Oliver Smith already was suffering a heavy heart when he arrived at his Hidden Valley Lake home of nearly 30 years Sunday to find everything flattened into an almost indistinguishable mess.
Somewhere in the rubble of the Powder Horn Road home was an urn, or what remained of it, containing the ashes of Smith’s wife. She died last month.
Considering that fact, Smith, 88, was overcome with emotion, his eyes welling with tears. He’d been planning to spread the ashes when he could gather the family.
“We didn’t get the chance,” he said.
Smith was among thousands of residents making an emotional return to the Hidden Valley Lake community east of Middletown on Sunday, a week and a day after mandatory evacuations were ordered in the face of the fast-moving Valley fire.
After traveling through a bottleneck of cars at the community’s main gate on Hartmann Road, the former evacuees fanned out, anxious to see for themselves how their homes made out.
For dozens, the day was a somber exercise searching through the rubble of their homes for any items of precious value. A child’s bronzed shoe. Wedding rings. Military medals.
There also were moments of levity. “Hey, my Xbox!” yelled a young man helping his family look through the rubble. Of course, the game console was toast.
The “repopulation,” as the lifting of the evacuation order is called, came as firefighters continued to corral the Valley fire Sunday, bringing containment of the 8-day-old blaze to 69 percent — a significant jump from the Saturday figure of 53 percent.

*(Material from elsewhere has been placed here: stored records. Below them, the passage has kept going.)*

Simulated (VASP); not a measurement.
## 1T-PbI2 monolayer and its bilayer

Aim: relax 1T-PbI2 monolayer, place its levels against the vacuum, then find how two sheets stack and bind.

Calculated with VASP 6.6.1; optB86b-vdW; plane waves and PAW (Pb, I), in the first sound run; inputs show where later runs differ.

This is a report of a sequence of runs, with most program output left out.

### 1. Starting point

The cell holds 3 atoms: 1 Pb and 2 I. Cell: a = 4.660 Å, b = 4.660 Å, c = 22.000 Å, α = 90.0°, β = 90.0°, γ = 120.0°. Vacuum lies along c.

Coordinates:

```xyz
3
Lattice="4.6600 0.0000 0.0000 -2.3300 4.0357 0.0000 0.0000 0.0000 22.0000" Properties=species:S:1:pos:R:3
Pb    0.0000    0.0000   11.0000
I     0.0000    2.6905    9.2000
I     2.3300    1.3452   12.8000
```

The fire has consumed 75,711 acres. At least three people died in the blaze and at least 1,050 structures — most of them homes — have been destroyed, with the number likely to rise.
The burned acreage was up slightly higher than the day before, but it was due to better mapping and assessment of the damage, officials said.
“It doesn’t mean the fire made runs,” said Cal Fire Capt. Richard Cordova, who said crews continue to make good progress constructing containment lines.
He said fire officials are hoping for 100 percent containment by the end of this week.
Residents of the Jerusalem Grade, Grange Road and Butts Canyon Road areas were allowed to return Sunday, along with those from Hidden Valley Lake.
Middletown residents were let back in Saturday but should boil water before drinking it, the Lake County Office of Emergency Services said.
On Monday, officials will reopen areas of North Loch Lomond, Seigler Springs and Bonanza Springs at 5 p.m.
Cobb, Loch Lomond and Anderson Springs remain closed, along with other small areas within the fire’s 116-square-mile footprint.
Officials have yet to release estimates of how many homes in Hidden Valley Lake and the adjacent Rancho subdivision were destroyed or damaged by the fire. Many residents pegged the number at about 100, based on their own observations.
Almost as shocking as the number of homes lost was the number of homes left standing. There are about 2,600 homes in Hidden Valley, which is home to about 5,500 residents.
The Valley fire broke out on Cobb Mountain the afternoon of Sept. 12 and devoured 40,000 acres in 12 hours, driven by high winds that funneled it into Middletown and on toward Hidden Valley Lake.